Ditched the tripod today to try my hand at, well, handheld. Before leaving the house I tested/calibrated how low I can shoot handheld with the 50 f/1.8G and get pixel-sharp photo...came in around 1/40, which is better than I expected because I'm about average when it comes to hand'holdability and stability.
These are all shot at base ISO, pushed in post when necessary (ISOless). The flower shots are indoors at the Bellagio Hotel in Vegas, with sunlight coming through the glass ceiling. Tried to keep the shutter at or above 1/50. All shot raw, processed with ACR 6.7RC, including ACR sharpening + CS5 micro-contrast sharpening.
snapsy wrote:
Ditched the tripod today to try my hand at, well, handheld. Before leaving the house I tested/calibrated how low I can shoot handheld with the 50 f/1.8G and get pixel-sharp photo...came in around 1/40, which is better than I expected because I'm about average when it comes to hand'holdability and stability.
These are all shot at base ISO, pushed in post when necessary (ISOless). The flower shots are indoors at the Bellagio Hotel in Vegas, with sunlight coming through the glass ceiling. Tried to keep the shutter at or above 1/50. All shot raw, processed with ACR 6.7RC, including ACR sharpening + CS5 micro-contrast sharpening.
BigIronCruiser wrote:
What kind of trouble did you have with color shift when you pushed # 8?
I haven't had any noticeable color shift / hue-twist issues in my pushes except for the very deepest pushes (ISO 100 -> 3200+) and the only color shift there is a slight green tint in the shadows from ACR, which is corrected with a +2 shadow tint adjustment (in the ACR camera calibration tab). I haven't examined skin tones yet so that assessment may change.

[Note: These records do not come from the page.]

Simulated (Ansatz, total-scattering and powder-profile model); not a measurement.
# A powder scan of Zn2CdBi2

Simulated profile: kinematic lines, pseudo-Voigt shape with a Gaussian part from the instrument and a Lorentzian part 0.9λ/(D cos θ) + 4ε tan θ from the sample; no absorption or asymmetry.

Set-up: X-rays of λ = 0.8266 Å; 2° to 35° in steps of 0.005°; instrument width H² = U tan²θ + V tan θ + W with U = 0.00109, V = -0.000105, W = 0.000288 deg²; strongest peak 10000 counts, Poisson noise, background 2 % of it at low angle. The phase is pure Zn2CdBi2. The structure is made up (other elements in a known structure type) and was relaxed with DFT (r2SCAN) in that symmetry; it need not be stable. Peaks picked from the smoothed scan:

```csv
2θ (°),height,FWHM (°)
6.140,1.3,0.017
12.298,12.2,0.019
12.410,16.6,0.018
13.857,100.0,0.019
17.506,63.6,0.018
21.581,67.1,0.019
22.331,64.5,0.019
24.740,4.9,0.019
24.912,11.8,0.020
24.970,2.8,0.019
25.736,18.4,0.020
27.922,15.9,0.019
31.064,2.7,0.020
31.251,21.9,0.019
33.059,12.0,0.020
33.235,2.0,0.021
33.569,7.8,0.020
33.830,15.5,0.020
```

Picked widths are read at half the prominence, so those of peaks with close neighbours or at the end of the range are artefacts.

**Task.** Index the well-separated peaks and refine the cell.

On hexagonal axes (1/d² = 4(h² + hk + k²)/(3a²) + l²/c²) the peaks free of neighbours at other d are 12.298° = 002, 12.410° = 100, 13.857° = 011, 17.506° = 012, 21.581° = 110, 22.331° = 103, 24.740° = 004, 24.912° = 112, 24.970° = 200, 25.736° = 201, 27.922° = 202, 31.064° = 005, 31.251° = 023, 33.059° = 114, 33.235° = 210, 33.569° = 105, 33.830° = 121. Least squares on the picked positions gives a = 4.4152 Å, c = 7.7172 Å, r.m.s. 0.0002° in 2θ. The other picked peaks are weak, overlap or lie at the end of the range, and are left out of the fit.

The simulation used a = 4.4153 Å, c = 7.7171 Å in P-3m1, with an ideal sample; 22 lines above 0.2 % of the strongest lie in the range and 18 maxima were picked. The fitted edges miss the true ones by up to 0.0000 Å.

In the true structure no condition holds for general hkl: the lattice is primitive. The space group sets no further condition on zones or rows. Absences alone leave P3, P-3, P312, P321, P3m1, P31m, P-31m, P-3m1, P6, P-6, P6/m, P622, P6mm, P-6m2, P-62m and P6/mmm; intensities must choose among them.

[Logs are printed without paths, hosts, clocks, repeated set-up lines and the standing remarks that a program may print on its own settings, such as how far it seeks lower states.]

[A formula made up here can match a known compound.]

Here's a color checker chart at ISO 100, ISO 6400, and then ISO 100 pushed to ISO 6400. No ACR color changes were done on the push except for the aforementioned +2 shadow tint.
snapsy wrote:
Ditched the tripod today to try my hand at, well, handheld. Before leaving the house I tested/calibrated how low I can shoot handheld with the 50 f/1.8G and get pixel-sharp photo...came in around 1/40, which is better than I expected because I'm about average when it comes to hand'holdability and stability.
These are all shot at base ISO, pushed in post when necessary (ISOless). The flower shots are indoors at the Bellagio Hotel in Vegas, with sunlight coming through the glass ceiling. Tried to keep the shutter at or above 1/50. All shot raw, processed with ACR 6.7RC, including ACR sharpening + CS5 micro-contrast sharpening.
Snapsy, these shots are quite amazing and thank you for taking the time to post them. Apart from being impressed with how clean the native 6400 shot is, coming from Canonland the concept of ISOless shooting seems as feasible as Newt's moon colony so it isn't something I have been paying attention to.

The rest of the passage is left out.